Troubleshooting Your PC: Erasing History


Adapted From: Troubleshooting Your PC For Dummies, 3rd Edition

Wherever you go on the Web, Internet Explorer builds a history of the sites you visit and the pages you look at. The history list is handy if you want to revisit a Web site and can't remember the URL. The list also enables others to see the sites you've visited — a potential source of embarrassment. You can tweak history by editing or disabling the list.

To remove any Web site or specific Web page from the Internet Explorer history list, follow these steps:

1. Click the Favorites button in Internet Explorer.

2. Choose History (if necessary).

The history list appears on the left side of the browser window. Recently visited sites appear in time categories: 3 Weeks Ago, 2 Weeks Ago, Last Week, and Today.

3. Open a time category.

Within each category, you find a folder representing each Web site you visited. Within each folder are links to individual pages on the site.

4. Right-click any item you want to delete.

5. Choose Delete from the pop-up menu.

6. Click Yes in the warning dialog box if you’re asked to confirm.

The offending entry is gone.

Alas, the entry still may appear on the Address drop-down list. If so, continue reading in the next section.

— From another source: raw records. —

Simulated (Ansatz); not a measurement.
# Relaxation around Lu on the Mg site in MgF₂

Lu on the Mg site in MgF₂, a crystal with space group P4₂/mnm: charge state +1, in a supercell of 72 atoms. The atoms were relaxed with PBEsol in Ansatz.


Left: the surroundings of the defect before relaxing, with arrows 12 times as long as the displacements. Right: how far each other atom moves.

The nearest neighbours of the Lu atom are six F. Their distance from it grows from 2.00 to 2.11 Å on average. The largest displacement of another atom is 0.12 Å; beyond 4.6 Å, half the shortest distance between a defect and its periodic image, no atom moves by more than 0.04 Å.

  • The Ctrl+H key combination can also be used to show the History list.
  • The number of days the history list keeps track of is initially set to 20. This value can be adjusted, as covered in the section “Disabling history altogether,” just ahead in this article.
  • Removing a History item isn’t the same thing as removing an Internet cookie.

Clearing all the history

People who don’t read history are doomed to repeat it. And, why not? Let’s just go and make those same mistakes over and over. It builds character, or something like that.

When the entries on the History list appear to be overwhelming, consider zapping them all:

1. Open the Control Panel.

2. From the Control Panel Home, choose Network and Internet, and then choose Internet Options; from the Control Panel Classic view, open the Internet Options icon.

The Internet Properties dialog box appears.

3. Click the Delete button.

It’s found in the Browsing History area. Clicking the button displays the Delete Browsing History dialog box.

4. Click the Delete History button.

5. Click Yes to confirm.

6. Click the Close button to dismiss the Delete Browsing History dialog box.

7. Click the OK button to make the Internet Properties dialog box go away.

For some reason, these steps do not completely erase your Internet history. No, the places you visited today aren’t removed. You can manually remove those items per the directions in the preceding section.

Disabling history altogether

When the History list is a complete and utter bother, just get rid of it:

1. Open the Control Panel.

2. From the Control Panel Home, choose Network and Internet, and then choose Internet Options; from the Control Panel Classic view, open the Internet Options icon.

The Internet Properties dialog box appears.

3. Click the Settings button in the Browsing History area.

4. Set the Days to Keep Pages in History option to 0.

This option is found at the bottom of the dialog box.

5. Click OK.

6. Click OK again to close the Internet Properties dialog box.

Although this technique eliminates history tracking for previous days, note that Internet Explorer still keeps track of the history today. So, if you have been somewhere today and you don’t want anyone to know about it before midnight, you still have to manually delete the entries, as covered in the section “Clearing places from the history,” earlier in this article.